Instagram censors Planned Parenthood meme posted by black activist… the PURGE of speech continues

Tuesday, July 17, 2018 by

Via the Christian Post, Instagram has censored a factually correct meme that reveals more black lives are killed by abortion every two weeks than were killed in an entire century of lynching by the KKK.

The claim is factually true, but Instagram doesn’t like truth when it reveals the murder rate of Planned Parenthood. Here’s the full story via the Christian Post:

Instagram deleted a meme comparing the number of blacks lynched by the Ku Klux Klan to the number of black fetuses aborted by Planned Parenthood.

Ryan Bomberger, black co-founder of the pro-life Radiance Foundation who was conceived during the rape of his mother, is defending a controversial meme he created blasting abortion giant Planned Parenthood as worse than the KKK after Instagram said it encourages violence.

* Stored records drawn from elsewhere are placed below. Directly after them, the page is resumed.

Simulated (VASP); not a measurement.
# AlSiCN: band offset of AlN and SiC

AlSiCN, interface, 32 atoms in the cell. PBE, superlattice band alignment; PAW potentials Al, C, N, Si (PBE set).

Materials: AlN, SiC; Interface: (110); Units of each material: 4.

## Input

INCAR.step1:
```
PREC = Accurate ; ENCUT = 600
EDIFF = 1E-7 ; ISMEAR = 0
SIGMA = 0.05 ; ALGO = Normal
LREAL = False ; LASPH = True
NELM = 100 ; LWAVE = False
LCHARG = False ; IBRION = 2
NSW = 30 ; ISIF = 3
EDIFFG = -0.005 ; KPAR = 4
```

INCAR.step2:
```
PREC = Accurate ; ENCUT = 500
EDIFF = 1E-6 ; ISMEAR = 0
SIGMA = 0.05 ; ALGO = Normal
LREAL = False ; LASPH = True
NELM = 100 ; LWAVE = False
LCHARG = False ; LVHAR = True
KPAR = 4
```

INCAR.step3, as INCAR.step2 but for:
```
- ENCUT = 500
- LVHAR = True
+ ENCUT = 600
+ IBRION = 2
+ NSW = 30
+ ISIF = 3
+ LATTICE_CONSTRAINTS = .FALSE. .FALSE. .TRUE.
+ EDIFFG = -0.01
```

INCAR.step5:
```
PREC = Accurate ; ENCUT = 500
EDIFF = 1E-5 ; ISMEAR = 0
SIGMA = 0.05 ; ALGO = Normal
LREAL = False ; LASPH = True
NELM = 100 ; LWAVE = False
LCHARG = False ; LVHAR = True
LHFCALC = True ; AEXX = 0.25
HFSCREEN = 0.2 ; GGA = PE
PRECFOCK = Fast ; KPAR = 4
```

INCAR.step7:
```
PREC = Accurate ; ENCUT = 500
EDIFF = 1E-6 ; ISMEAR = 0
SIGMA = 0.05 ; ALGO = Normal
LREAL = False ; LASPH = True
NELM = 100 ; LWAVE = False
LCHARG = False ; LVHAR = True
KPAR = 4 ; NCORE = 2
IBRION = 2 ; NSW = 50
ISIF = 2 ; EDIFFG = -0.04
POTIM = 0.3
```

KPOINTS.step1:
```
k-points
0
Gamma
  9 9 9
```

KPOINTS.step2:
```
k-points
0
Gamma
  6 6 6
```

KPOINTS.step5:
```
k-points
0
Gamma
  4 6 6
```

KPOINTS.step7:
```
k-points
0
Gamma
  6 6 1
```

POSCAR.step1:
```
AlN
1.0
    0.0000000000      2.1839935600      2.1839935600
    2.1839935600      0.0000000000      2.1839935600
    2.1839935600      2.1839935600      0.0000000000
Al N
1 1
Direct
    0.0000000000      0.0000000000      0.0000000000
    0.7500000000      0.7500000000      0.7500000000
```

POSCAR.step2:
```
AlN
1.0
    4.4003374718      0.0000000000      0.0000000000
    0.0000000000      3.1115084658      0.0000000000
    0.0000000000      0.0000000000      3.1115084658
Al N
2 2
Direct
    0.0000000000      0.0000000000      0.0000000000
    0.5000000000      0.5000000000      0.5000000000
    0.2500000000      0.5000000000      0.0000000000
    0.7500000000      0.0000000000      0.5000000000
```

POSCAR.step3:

“While writing this article, we were censored by Deities of Diversity. Apparently, Instagram deleted our post, threatening to restrict or disable our account if we violate their guidelines again. But … we didn’t violate any guidelines,” Bomberger wrote in his defense of the meme Friday.

“The explanation they included in the warning were about threatening violence. Of course the meme wasn’t threatening violence–it denounced racial violence, no matter the era. But Titans of Tolerance have no interest in the truth. They can delete our posts, and even our account, but they can’t delete the truth. And of course, there was no due process, no appeal process, no one to reach to correct this injustice. There was no option other than to click OK and the purge was complete. #Liberalism,” he noted.

The controversy over the meme was sparked last Thursday after writer Ayana Lage called out California megachurch Bethel Redding’s worship pastor, Brian Johnson on Twitter, for sharing Bomberger’s meme on Instagram. Brian Johnson deleted the post after it was pointed out as insensitive but what happened after that encounter kept the story running.

“He deletes the post and eventually his entire Instagram account after pushback, but remarks in private conversation that ‘…many of them live with a victim mentality and that is difficult to handle when you’re trying to work with them.’ Them in this case is black people,” Lage shared.

Bethel Redding’s senior pastor and Brian Johnson’s father, Bill Johnson, later reposted the meme Lage called “offensive” while noting it was created by a black man. Other Bethel leaders including Kris Vallotton insisted that Brian has a right to speak about the issue of the effects of abortion on the black community because he adopted a black baby.

In his defense of his meme on Friday, Bomberger said the intent of the graphic was to bring awareness to the ravages of abortion on the black community while highlighting the connection between Planned Parenthood’s founder, Margaret Sanger and the KKK.

“The meme juxtaposes the vile, racist and elitist worldview of those in white coats who unapologetically set out to control the population with the same racism that drove the murderous acts of a bunch of cowards in white sheets,” Bomberger said.

“If people want to be offended by anything, be offended by a worldview that denies that we’re all created equal and justifies the slaughter of the weakest among us. Be offended that women are told by a billion-dollar abortion industry that they’re not stronger than their circumstances (Phil 4:13). Be offended that religious leaders (herehere and here) are blessing abortion mills as ‘holy ground’ and ‘sacred work’,” he continued. “…But don’t be offended because you simply don’t know what you don’t know.”

In an extended statement on the meme controversy, Bill Johnson further argued that there was no intent to offend anyone with the meme and it was simply an effort to highlight the grim reality of abortion and its effect on black America.

“I and everyone I know is rightfully outraged at the KKK; embarrassed that it is a part of American history. Anyone who reacts to me, or the meme because they think it’s an effort to lessen our disgust towards this disaster is rightfully angered,” he said.

“The KKK caused unimaginable pain and destruction to some of our nation’s greatest. But the intent of the meme was quite different, whether or not you agree with the method. The hangings of the KKK were public — an unforgettable act of hatred, evil, and cruelty at the highest possible level — targeting blacks. Abortion is done behind closed doors — targeting the unborn, including a great number of blacks. Perhaps if the pain and the torture of abortions were broadcast on reality TV the public would find it as disgusting as the KKK. And that was and is the point,” he ended.